Reading: CNN-SR & CNN-UniSR & CNN-BiSR — Block Upsampling (HEVC Inter Prediction)

Modified EDSR, 3.8%, 2.6%, 3.5% BD-Rate Reduction Under RA, LDB & LDP Configurations

Sik-Ho Tsang
5 min readMay 30, 2020
Overall Framework

In this story, “Convolutional Neural Network-Based Block Up-Sampling for HEVC” (CNN-SR & CNN-UniSR & CNN-BiSR), is presented. I read this because I work on video coding research. This paper extends the idea of another TCSVT paper, Li TCSVT’18, in 2018 TCSVT. In this paper:

  • The coding block is downsampled before encoding to save more bits so that coding efficiency can be improved.
  • The overall framework is similar to Li TCSVT’18 except that there is no second-stage upsampling in this paper. (Thus, I will not cover the framework here.)
  • Also, depending on the frame type, different networks with different inputs are used. And they are called CNN-SR, CNN-UniSR and CNN-BiSR.

This is a paper in 2019 TCSVT where TCSVT has high impact factor of 4.046. (Sik-Ho Tsang @ Medium)

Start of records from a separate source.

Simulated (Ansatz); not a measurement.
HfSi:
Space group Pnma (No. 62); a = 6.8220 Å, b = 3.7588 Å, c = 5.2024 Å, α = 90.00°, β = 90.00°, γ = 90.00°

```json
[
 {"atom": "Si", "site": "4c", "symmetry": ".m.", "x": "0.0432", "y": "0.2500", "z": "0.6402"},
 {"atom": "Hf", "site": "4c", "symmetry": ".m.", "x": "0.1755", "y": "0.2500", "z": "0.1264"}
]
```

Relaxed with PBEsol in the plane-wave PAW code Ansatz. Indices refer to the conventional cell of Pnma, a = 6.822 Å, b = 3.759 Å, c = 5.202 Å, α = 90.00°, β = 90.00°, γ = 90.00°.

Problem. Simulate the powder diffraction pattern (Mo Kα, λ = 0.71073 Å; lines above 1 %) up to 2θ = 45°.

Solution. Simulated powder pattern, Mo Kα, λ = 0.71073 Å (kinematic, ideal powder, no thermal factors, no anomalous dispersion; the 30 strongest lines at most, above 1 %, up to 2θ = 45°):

  1. Single-Frame Up-Sampling CNN (CNN-SR)
  2. Multi-Frame Up-Sampling CNN (CNN-UniSR & CNN-BiSR)
  3. Experimental Results

1. Single-Frame Up-Sampling CNN (CNN-SR)

Single-Frame Up-Sampling CNN

1.1. Network Architecture

  • EDSR is revised to become CNN-SR. The entire CNN-SR can be divided into four functional units.
  • The first unit, from Conv1 to Conv2 and Sum, performs feature extraction and enhancement at low resolution.
  • There are 6 residue-learning blocks (ResBlocks), each of which consists of two convolutional layers separated by a ReLU function and a Sum layer.
  • The second unit, i.e. the Deconv layer, performs resolution change.
  • The third unit, from Conv3 to Conv4 and Sum, performs feature enhancement at high resolution, including 8 ResBlocks herein.
  • The fourth unit, Conv5, performs the reconstruction from feature maps to pixels.

1.2. Differences from EDSR

  • First, a deconvolution layer is adopted to fulfill resolution change, slightly better than the convolution-shuffle layer in EDSR.
  • Second, the resolution change unit is moved to the middle of the entire network.
  • Third, the number of convolutional filters, in each convolutional layer, is decreased from 64 to 32.

2. Multi-Frame Up-Sampling CNN (CNN-UniSR & CNN-BiSR)

2.1. Multi-Frame Up-Sampling CNN (CNN-UniSR)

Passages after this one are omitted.